Recently, Wong & Partners successfully represented a taxpayer before the Special Commissioners of Income Tax (SCIT). The issues litigated before the SCIT concern many longstanding and key areas of transfer pricing disputes between taxpayers and the Malaysian Inland Revenue Board (IRB), and the conclusions of the hearing could have significant implications regarding the conduct of transfer pricing audits in Malaysia.
The IRB has increased its focus on transfer pricing related issues in recent years, which has resulted in a significant number of transfer pricing-focused audits. The IRB often takes an aggressive position in these audits, which creates challenges for taxpayers in supporting their transfer pricing policies.

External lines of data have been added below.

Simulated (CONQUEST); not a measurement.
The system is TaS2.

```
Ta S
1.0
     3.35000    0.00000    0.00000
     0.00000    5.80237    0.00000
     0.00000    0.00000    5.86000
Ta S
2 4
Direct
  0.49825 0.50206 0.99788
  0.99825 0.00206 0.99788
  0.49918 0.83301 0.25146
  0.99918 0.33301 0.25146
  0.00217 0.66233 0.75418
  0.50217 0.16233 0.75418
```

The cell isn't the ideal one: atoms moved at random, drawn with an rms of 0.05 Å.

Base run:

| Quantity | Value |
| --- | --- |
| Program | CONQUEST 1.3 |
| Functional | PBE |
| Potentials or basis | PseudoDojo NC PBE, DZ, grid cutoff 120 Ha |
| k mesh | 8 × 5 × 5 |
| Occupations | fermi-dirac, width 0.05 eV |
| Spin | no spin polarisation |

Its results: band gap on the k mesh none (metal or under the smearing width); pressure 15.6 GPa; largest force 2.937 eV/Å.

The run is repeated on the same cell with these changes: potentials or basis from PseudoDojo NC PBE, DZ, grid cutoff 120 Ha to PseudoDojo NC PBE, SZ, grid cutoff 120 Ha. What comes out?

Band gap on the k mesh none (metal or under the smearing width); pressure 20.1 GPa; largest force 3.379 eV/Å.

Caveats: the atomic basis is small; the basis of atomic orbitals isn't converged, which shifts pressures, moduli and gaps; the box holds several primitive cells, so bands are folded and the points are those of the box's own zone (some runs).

Given there have been few transfer pricing cases litigated in Malaysia, this is a relatively untested area of law, which in turn has allowed the IRB to push the boundaries on the interpretation of the law, resulting in occasions where it has deviated from commonly understood transfer pricing principles in audit situations. This has caused confusion and has resulted in greater challenges in resolving transfer pricing audits in Malaysia.
In this case the taxpayer is a Malaysian subsidiary of a multinational company dealing in fast moving consumer goods. The taxpayer was appointed to act as a limited risk distributor for a related party entity to oversee the distribution of its products in Malaysia. It was agreed that the related company would set the prices of the goods sold to the taxpayer in a manner that guaranteed a margin that adhered to arm’s length principles. The margin was based on providing the taxpayer with a return on sales (RoS) based on the results of comparable third-party distributors.
Following a transfer pricing audit, the IRB decided to invoke its powers under the Income Tax Act 1967 to adjust the transactions between the taxpayer and the related company, contrary to a detailed transfer pricing analysis prepared by the taxpayer and represented in transfer pricing documentation. The IRB concluded that the taxpayer had mischaracterised itself in the functional analysis, and was not a limited risk distributor, and should therefore be entitled to a higher compensation.
The IRB also selected five of its own comparable companies, after rejecting those put forward by the taxpayer, and insisted that transfer pricing adjustments were to be made to the median of the results of the comparable companies, instead of assessing whether the actual results of the tested party were within any point of the arm’s length or the interquartile range.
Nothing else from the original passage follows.